This year will bring payoffs for a number of simmering controversies that have drawn the world’s attention to Swaziland, sub-Saharan Africa’s last absolute monarchy.
Matters to be resolved include a new Constitution, workers’ dissatisfaction with the government, the power of the courts vis-Ã -vis traditional authorities, the purchase of a $45-million private jet for the king, and the country’s continuing participation in trade treaties with the United States and European Union.
“The days when Swazis remain silent in the face of poor leadership are over,” says Africa Magongo, president of the Swaziland Federation of Trade Unions (SFTU).
Allied with the Swaziland Federation of Labour, and with a combined membership of 84 000 from 23 affiliated unions, the SFTU has called for mass action on January 23 and 24. Organisers promise the protest will shut down the country to draw attention to workers’ desire for political reform.
The tactic will be used for the first time since the mid-1990s, when a series of worker stayaways brought Swaziland to a standstill — though with little success in moving traditional leadership toward democracy.
Since then the SFTU has formed alliances with strategic partners such as the Geneva-based International Labour Organisation and the US workers federation, the AFL-CIO.
The groups have threatened to press for economic sanctions against Swaziland and end the kingdom’s trade privileges with the US and EU, which allow Swazi goods to enter the US market duty free and provide in the EU a guaranteed customer for the country’s sugar, often at higher than prevailing world-market prices. The trade benefits have prompted an expansion of the export sector and made sugar Swaziland’s top export.
Economic threats from the SFTU allies have prompted the government to rewrite an Industrial Relations Act that limited union activities and led the palace to drop a royal decree that violated press freedom and prohibited lawsuits against government officials.
Western envoys last year were active in reminding the government of its treaty obligations to democratise the country.
“The sugar protocol is tied to good governance,” says British ambassador David Reader.
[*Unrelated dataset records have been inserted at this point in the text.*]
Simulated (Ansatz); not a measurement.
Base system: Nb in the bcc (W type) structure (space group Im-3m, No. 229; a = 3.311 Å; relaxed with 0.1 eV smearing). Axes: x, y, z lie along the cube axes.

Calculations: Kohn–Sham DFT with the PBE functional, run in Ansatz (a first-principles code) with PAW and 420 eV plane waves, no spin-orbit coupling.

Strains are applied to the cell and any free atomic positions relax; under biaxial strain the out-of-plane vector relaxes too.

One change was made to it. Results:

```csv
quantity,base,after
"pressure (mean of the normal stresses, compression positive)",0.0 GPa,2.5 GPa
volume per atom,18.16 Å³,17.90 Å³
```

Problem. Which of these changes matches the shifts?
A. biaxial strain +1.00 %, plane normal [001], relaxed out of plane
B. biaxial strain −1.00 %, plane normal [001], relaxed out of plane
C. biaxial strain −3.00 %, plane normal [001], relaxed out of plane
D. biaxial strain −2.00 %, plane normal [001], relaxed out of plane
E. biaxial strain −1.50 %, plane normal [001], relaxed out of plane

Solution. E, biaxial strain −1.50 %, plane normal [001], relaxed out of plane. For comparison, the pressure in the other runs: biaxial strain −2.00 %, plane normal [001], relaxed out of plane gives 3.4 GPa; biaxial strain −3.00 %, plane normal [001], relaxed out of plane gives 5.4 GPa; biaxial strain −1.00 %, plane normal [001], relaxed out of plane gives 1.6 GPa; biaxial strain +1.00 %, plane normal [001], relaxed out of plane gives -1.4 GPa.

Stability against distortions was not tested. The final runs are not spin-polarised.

No-nonsense US Ambassador James McGee has told the government that Swaziland’s continued participation in his country’s African Growth and
Opportunities Act, which has jump-started the kingdom’s industrial sector, is up for periodic review.
Much attention will be focused in the months ahead on a new Constitution.
According to a preliminary report by Prince Mangaliso Dlamini, the new Constitution, which was commissioned by King Mswati III in 1996 with an original due date of 1998, will continue a 30-year-old ban on political opposition to royal rule, while strengthening traditional structures.
The king has handed the report to Prince David Dlamini for the constitutional drafting process.
From the start of the constitutional exercise, the Swaziland Democratic Alliance, an umbrella organisation of banned political and human rights groups and labour unions, has rejected what an alliance member calls “the palace Constitution”.
An appeal court ruling in December that the king has no authority to promulgate laws by decree has given the alliance a legal justification to challenge the Constitution when it is presented to the nation.
The ruling pertained to a law that prohibited bail for certain criminal suspects, but the principle will hold true for other royal decrees if they were to be contested in court.
The constitutional exercise was initiated by royal decree, says Paul Shilubane, president of the Swaziland Law Society, which intends to challenge the resulting Constitution.
After the ruling Prime Minister Sibusiso Dlamini, who was appointed by Mswati in 1996, said the government would ignore the appeal court ruling against the king’s power to decree laws. “Chaos would result,” he said.
His remarks led the six South African magistrates who made up the appeal court to resign in protest.
With no operative appeal court, the kingdom’s highest judicial body, the High Court, declared it would not handle government cases until the prime minister issued an apology and the government agreed to abide by court decisions in future.
“A government that publicly and unabashedly declares that it will defy court orders, whatever the purported justifications, must be ashamed to stand in the community of nations,” High Court Justices Thomas Masuku, Josiah Matsebula and Stanley Maphalala said in a statement.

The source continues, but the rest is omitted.